The narrative of the film shifts between three perspectives: the middle-aged father NJ, the 8-year-old son Yang-Yang, and the teenage daughter Ting-Ting.

Everything starts with a wedding, concludes with a funeral, and contemplates areas of human life in between. Each member of the family asks questions about life as they live through everyday dilemmas.

NJ is a businessman who works at a computer company that is in danger of bankruptcy. Ting-Ting is an introverted and lonely teenage girl who only hangs out with a friend and her friend’s boyfriend. Yang-Yang differs from the rest of the family because of his curiosity and his way of exploring the world. He likes to capture with his camera people’s necks so they can see that visually inaccessible part of themselves. He also trains his lung capacity in his house’s bathroom and makes fun experiments with funnels and bottles. The child uses these activities to escape school and family struggles.

The characters are so immersed in their personal anguish that they are not able to see the conflicts that they own family members have, causing a more than evident inability to relate to each other.

“Yi Yi” is a tale about everyday struggle. It reflects the emptiness of relationships and family: the film’s protagonic family is everyone’s family. We live with them, share a lot of things, but we never get to know their struggles or desires; we are too busy with ourselves because we live in a dehumanized capitalist society that we naturalize and simply get used to it.

 

1. The Tree of Life

“The Tree of Life” is a 2011 film written and directed by Terrence Malick.

It’s the story of a Texas family in the 1950s. The film follows the life journey of the eldest son, Jack, through childhood to his adult years as he tries to reconcile a complicated relationship with his father. We can see in Jack’s childhood sequences contrasted family relationships: the one with his authoritarian father and the other with his mother, who represents for him a figure of absolute purity and kindness. Jack finds himself a lost soul in the modern world, seeking answers to the origins and meaning of life while questioning the existence of faith.

The tree of life is the connection between Earth and Heaven (nature-religion). This connection gives an ontological meaning to humanity, not simply our passage through the earth, but the evolution of our beings, the concepts that govern our life and how we transcend through our actions.

Besides the theological reflections, nature plays a primordial role. In the images of the formation of the Universe that the film shows us, for example, the weight of nature is not only the formation of galaxies or the meteorite that annihilated a part of life on Earth million years ago, but it is also the formation of the first beings that began to populate our planet.
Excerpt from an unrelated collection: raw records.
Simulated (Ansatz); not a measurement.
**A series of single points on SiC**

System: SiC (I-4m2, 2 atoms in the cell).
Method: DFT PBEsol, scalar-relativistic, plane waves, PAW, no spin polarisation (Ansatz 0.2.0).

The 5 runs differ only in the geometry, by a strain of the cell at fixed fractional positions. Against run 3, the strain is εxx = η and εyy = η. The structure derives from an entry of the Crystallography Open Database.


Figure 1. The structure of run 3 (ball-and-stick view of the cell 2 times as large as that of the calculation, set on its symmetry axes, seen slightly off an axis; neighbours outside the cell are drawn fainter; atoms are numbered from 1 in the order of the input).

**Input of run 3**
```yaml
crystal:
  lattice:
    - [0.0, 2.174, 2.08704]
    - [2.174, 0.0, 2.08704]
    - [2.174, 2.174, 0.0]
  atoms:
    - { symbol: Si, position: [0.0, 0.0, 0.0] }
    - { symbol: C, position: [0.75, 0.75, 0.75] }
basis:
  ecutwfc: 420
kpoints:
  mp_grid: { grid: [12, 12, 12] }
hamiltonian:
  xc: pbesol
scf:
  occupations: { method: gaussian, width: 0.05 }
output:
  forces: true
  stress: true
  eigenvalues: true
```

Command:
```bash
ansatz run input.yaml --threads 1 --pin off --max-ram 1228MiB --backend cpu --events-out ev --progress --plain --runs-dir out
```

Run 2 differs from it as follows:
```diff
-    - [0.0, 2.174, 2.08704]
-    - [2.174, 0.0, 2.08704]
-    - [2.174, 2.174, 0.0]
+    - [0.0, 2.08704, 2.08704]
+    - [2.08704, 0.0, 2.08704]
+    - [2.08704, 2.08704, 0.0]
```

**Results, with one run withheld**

This nature is represented in the film by the figure of a tree. A tree that will reflect the feelings of the people that surround it: the tree with no leaves nor color joins the mother who has just lost her son; the tree out of its natural environment is with adult Jack; and the tree full of flowers represents the family when they leave their house to start a new life.

In the end, we see a reunion between the characters in a kind of Heaven, confirming previously developed concepts in the film: living with memories, accepting the past, and forgiving to be able to heal our spiritual beings.